On Mon, Apr 24, 2023 at 03:56:54PM -0700, Andres Freund wrote:
> Hi,
>
> On 2023-04-24 18:36:24 -0400, Melanie Plageman wrote:
> > On Mon, Apr 24, 2023 at 6:13 PM Andres Freund <andres@anarazel.de> wrote:
> > > > Also, it seems like this (given the current code) is only reachable for
> > > > permanent relations (i.e. not for IO object temp relation). If other
> > > backend
> > > > types than checkpointer may call smgrwriteback(), we likely have to
> > > consider
> > > > the IO context.
> > >
> > > I think we should take it into account - it'd e.g. interesting to see a
> > > COPY
> > > is bottlenecked on smgrwriteback() rather than just writing the data.
> > >
> >
> > With the quick and dirty attached patch and using your example but with a
> > pgbench -T200 on my rather fast local NVMe SSD, you can still see quite
> > a difference.
>
> Quite a difference between what?
With and without the patch. Meaning: clearly tracking writeback is a good idea.
>
> What scale of pgbench did you use?
1000, as you did
>
> -T200 is likely not a good idea, because a timed checkpoint might "interfere",
> unless you use a non-default checkpoint_timeout. A timed checkpoint won't show
> the issue as easily, because checkpointer spend most of the time sleeping.
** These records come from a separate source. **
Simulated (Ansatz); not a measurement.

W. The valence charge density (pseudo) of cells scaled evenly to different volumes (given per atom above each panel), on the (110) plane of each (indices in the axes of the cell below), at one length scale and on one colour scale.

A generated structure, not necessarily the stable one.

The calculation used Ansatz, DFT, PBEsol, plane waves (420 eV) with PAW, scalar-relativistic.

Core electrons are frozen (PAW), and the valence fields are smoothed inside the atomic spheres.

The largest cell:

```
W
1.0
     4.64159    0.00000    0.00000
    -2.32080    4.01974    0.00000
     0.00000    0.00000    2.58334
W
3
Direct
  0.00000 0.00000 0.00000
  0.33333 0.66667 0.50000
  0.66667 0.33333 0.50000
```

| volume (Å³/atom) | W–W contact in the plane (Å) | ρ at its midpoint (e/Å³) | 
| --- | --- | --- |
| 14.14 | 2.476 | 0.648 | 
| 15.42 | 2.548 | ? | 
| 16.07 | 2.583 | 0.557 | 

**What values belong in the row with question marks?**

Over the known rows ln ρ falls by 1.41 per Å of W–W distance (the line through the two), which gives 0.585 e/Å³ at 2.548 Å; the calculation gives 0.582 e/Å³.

Ah, I see. I did not use a non-default checkpoint timeout.
> > Patch needs cleanup/comments and a bit more work, but I could do with
> > a sanity check review on the approach.
>
> I was thinking we'd track writeback separately from the write, rather than
> attributing the writeback to "write". Otherwise it looks good, based on a
> quick skim.
Like you want a separate IOOp IOOP_WRITEBACK? Interesting. Okay.